Game on: Media_City Seoul 2004, the capital's third electronic-arts biennial, examined the social and psychological implications of today's video saturation and digital gaming

Art in America, May, 2005 by Richard Vine

If one biennial is good, four must be four times better--right? Such seems to be the thinking in Korea lately, where last fall major international art conclaves took place in Gwangju and Busan [see p. 72] and the World Ceramics Biennale is currently in its third installment [through June 19] in Icheon, Yeoju and Gwangju. Sandwiched between these massive events, Media_City Seoul 2004, the capital city's third biennial of video and electronic-based art, made a bid for critical notice with a calculatedly up-to-date theme: "Digital Homo Ludens, Game/Play."

Organized at the Seoul Museum of Art by artistic director Yoon Jin Sup, the show was diminutive in size with only 42 artists and groups, yet designed to generate popular appeal beyond the scale of its modest $1-million budget. The thesis of Dutch historian Johan Huizinga's 1938 book Homo Ludens--that play, a defining human characteristic, is the basis of all culture--was hitched to today's prevailing rage for computer games. Artists were selected by a team of hip international curators: Johan Pijnappel, a Dutch art historian, living in India, who was previously co-curator of the Worldwide Video Festival in Amsterdam; Liz Hughes, a filmmaker and the artistic director of the Australian media-arts organization Experimenta; freelance German curator Hans D. Christ, co-founder of a new-media "platform" called hartware medien kunst verein; and Tilman Baumgaertel, a critic, curator and teacher who divides his time between Berlin and Manila. With only seven Korean participants, the artist mix was decidedly global. Ancillary activities included "Funny Furniture," an exhibition in which "concept" chairs from 23 Korean designers were scattered throughout the museum's common areas, as well as a lecture series, workshops for children, an "artist cafe" where visitors could confer with show participants, and an information center containing printed matter and computer links to 10 media-arts organizations abroad.

Ironically, this populist approach served to highlight the technological shortcomings of much of the work. Korea, home of Samsung and many other high-tech firms, is exceptionally advanced in digital media, its everyday environment saturated with high-speed Internet access, high-definition video imagery, dazzling computer-game options and sci-fi cell phones. In this context, the equipment and formal ideas displayed by artists--who usually work without cutting-edge facilities and huge commercial budgets--tend to come off as rudimentary and quaint. Success, whether with critics or the general public, depends more on esthetic strategy than on hardware or programming skills.

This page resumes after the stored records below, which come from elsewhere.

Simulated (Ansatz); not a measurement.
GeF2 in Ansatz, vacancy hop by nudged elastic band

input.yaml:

Many artists confined their efforts to the personal and experiential. At one corny extreme, a four-member Australian group led by Stephen Barrass offered ZiZi the Affectionate Couch (2003), a shaggy, sea-slug-shaped vibrating sofa that purrs when stroked or mews for attention if neglected. At the discomforting pole, viewers confronted black-and-white videos showing Marina Abramovic and Ulay, in a 1977 performance, sitting face to face and repeatedly slapping each other, or Korea's Lee Se Jung, in 2001, placing a plastic bag over her head, drawing a face on it and then sucking the entire sack into her mouth. The color video Slow Service (2003), by Australia's Marcus Lyall, found a humorous middle ground in slow-motion studies of people anticipating, then being hit with, great globs of foodstuff--pea soup, mustard, beans, etc.

A few pieces, like the Swiss team Collectif_Fact's video showing parts of a deconstructed cityscape in seemingly random motion, emphasized classic modernist anomie. But many others highlighted the intense, predatory violence that now seems to have displaced old-school fragmentation and drift. China's Feng Mengbo, once known for slide shows rife with family nostalgia, presented a game-based 3D animation in which floating figures, including his own, blast bloodily away at each other in undefined space. Inside Australian artists Stephen Honegger and Anthony Hunt's brown shipping container one found a virtual-reality schema of the museum interior. From a viewpoint behind a pistol, visitors searched the barren galleries and corridors for an intruder. Once found--where else?--inside the depicted container, the stranger was immediately shot dead, with abundant gore.

If Container (2004) directly implicated the viewer in the thrill of slaughter, Shooter (2000-01), by Germany's Beate Geissler and Oliver Sann, shows the deadening effect of such "play" on its adherents. The work's oversized video projections scrutinize the mesmerized, slightly twitching faces of young gamesters as they maneuver, kill and die in the cyber realm of a network combat game.

Indeed, the insidiousness of new media was a subtext in a number of works. The three-person Australian team ENESS placed a hobbyhorse before a video screen showing a bucolic stylized landscape, with the speed and direction of the virtual journey determined by each rider's rate and vector of rocking. Far less anodyne was Cinema in the Woods (2003), Japanese artist Kenji Yanobe's installation composed of a kid-size puppet wearing a yellow anti-radiation suit as he stands--and occasionally dances--on a barrel before a little rough-hewn cabin, wherein video clips of duck-and-cover exercises and towering atomic explosions are constantly screened. The work's antiwar message seems clear and commendable enough, at least to an adult. Much creepier, however, is the subliminal import of Expecting (2003), an interactive video installation by Australia's Van Sowerwine, Isobel Knowles and Liam Fennessy. By squeezing a small teddy bear, viewers cause a semi-realistic cartoon figure, identified in an accompanying text as a lonely eight-year-old named Charlotte, to swell with pregnancy, lie down on the floor of her bedroom and give birth to a small male playmate.